2. Pursuant to the terms of the Management Services Agreement, JCIV has
employed Xxxxxxxx to serve as the Chief Executive Officer and President of JCM.
3. The term of the Management Services Agreement expires on April 30,
2001.
4. JCM, Xxxxxxxx and JCIV wish to accelerate the termination date
specified in the Management Services Agreement and enter into this Agreement
whereby, among other things, Xxxxxxxx will provide transition services to or
through JCIV.
AGREEMENT:
1. AMENDMENT OF MANAGEMENT SERVICES AGREEMENT. JCIV, Xxxxxxxx and JCM
hereby agree that that Section 1 of the Management Services Agreement shall be,
and hereby is, amended and restated to read in full as follows:
"1. Engagement. The Company hereby retains Executive for the
period commencing on the Effective Date and continuing through March 15,
2001, subject to termination as provided under Section 4 below.
Executive accepts such engagement."
2. RESIGNATION OF XXXXXXXX AS AN OFFICER OF JCM. Effective as of 5:00
p.m., Pacific time, on the date of this Agreement, Xxxxxxxx hereby resigns as
(i) the President, Chief Executive Officer, Chief Financial Officer, Secretary
and tax matters partner of JCM, (ii) a member of the Board of Managers of JCM,
and (iii) a trustee of the trust created under the JCM 401(k) Retirement Plan.

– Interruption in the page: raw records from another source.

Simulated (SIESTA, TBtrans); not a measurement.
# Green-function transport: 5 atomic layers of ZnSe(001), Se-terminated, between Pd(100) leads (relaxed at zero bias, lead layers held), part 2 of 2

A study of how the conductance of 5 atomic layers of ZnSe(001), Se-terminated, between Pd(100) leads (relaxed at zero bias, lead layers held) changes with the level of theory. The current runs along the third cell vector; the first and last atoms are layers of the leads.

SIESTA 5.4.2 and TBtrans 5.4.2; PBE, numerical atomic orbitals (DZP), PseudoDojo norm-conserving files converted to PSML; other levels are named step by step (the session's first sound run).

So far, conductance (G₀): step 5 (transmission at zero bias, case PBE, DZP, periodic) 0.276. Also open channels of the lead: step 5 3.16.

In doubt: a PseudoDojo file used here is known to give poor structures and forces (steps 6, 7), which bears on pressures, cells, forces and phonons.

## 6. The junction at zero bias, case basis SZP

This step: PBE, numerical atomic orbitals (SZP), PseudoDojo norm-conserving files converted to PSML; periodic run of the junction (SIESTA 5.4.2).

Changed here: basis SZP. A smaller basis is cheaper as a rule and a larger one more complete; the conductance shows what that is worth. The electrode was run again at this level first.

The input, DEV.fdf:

Effective as of 5:00 p.m., Pacific time, on the date of this Agreement, Xxxxxxxx
hereby also resigns from all other officer, director, manager, partner or
trustee positions that he may have or may be deemed to have with JCM, IRM
Corporation or any affiliates (including trusts) or subsidiaries of JCM or IRM
Corporation.
3. NO FURTHER COMPENSATION OBLIGATIONS UNDER THE MANAGEMENT SERVICES
AGREEMENT. JCIV and Xxxxxxxx hereby agree and acknowledge that all compensation
payable to JCIV pursuant to Section 3(a) of the Management Services Agreement
for all periods up to and including the date of this Agreement has been paid in
full to JCIV and no further amounts shall be payable to JCIV or Xxxxxxxx
pursuant to Section 3(a) of the Management Services Agreement.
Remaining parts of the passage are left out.